The EU could reach its goal of making energy savings of 20% by 2020 simply by realising all cost-effective energy saving measures, according to a study commissioned by the European Climate Foundation and the Regulatory Assistance Project.
This would save European consumers €78 billion a year by 2020, cutting an average EU household's energy bill by €380 in 2020, estimated consultants Ecofys and the Fraunhofer ISI, who compiled the report.
In reality, however, EU policies are currently only delivering a third of the potential energy-saving measures, like insulating buildings or using electric motors in industrial installations, they said.
Meeting the target would require the bloc to save around 394 million tonnes of oil equivalent by 2020. The recession has reduced consumption by 70 Mtoe and new policies are expected to cut it further by 115 Mtoe, leaving the EU with a savings gap of 208 Mtoe by 2020, according to the report.
The EU will ultimately struggle to meet its other 2020 goals to reduce greenhouse gas emissions and increasing the share of renewables in its energy without realising its energy savings potential, the climate groups warned.
The Climate Foundation's 'Roadmap 2050' report in April concluded that energy-saving measures will be crucial to cutting emissions by more than 80% by 2050 in line with the bloc's long-term objective (EurActiv 14/04/10).
A key solution for ramping up energy savings would be to introduce a binding energy-savings target for end-use sectors in each member state, the report suggests. Such a target would not only serve to guarantee the ambitious implementation of existing EU energy efficiency policies, but strengthen national policies as well, it said.

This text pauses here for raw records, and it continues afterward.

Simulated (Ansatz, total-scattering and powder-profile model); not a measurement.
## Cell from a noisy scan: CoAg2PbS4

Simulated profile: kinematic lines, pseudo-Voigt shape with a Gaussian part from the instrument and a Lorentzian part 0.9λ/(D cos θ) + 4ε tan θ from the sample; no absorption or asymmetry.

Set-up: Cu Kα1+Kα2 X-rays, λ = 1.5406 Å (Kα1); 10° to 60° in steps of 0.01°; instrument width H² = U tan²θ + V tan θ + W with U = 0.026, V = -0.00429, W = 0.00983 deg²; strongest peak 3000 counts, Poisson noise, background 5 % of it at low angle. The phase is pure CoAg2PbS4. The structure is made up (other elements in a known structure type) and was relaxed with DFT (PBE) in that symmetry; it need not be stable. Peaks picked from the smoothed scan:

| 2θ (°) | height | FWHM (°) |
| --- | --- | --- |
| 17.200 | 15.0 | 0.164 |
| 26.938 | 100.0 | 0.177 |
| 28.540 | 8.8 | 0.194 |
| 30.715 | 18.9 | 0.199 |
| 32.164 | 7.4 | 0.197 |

Unlike the greenhouse gas reduction and renewables targets, which are sealed into EU law, energy efficiency is not a binding obligation on member states. The climate groups pointed to the weak implementation of the Energy End-Use Efficiency and Energy Services Directive, which set energy saving targets up to 2016, calling for high-level political commitment to targets.
The report comes ahead of the revision of the EU's Energy Efficiency Action Plan, which the European Commission is preparing to release this year (EurActiv 09/09/10).
Much of the debate surrounding the action plan has concentrated on whether the EU should make its 2020 goal legally binding on member states. But while many MEPs have thrown their weight behind a binding target, EU Energy Commissioner Günther Oettinger has indicated that he will assess in 2012 whether such measures are needed.
The report warned of the scale of the challenge. "Energy-saving measures are diverse and spread across all sectors, and will have to be implemented quickly enough to deliver their potential on time," it said.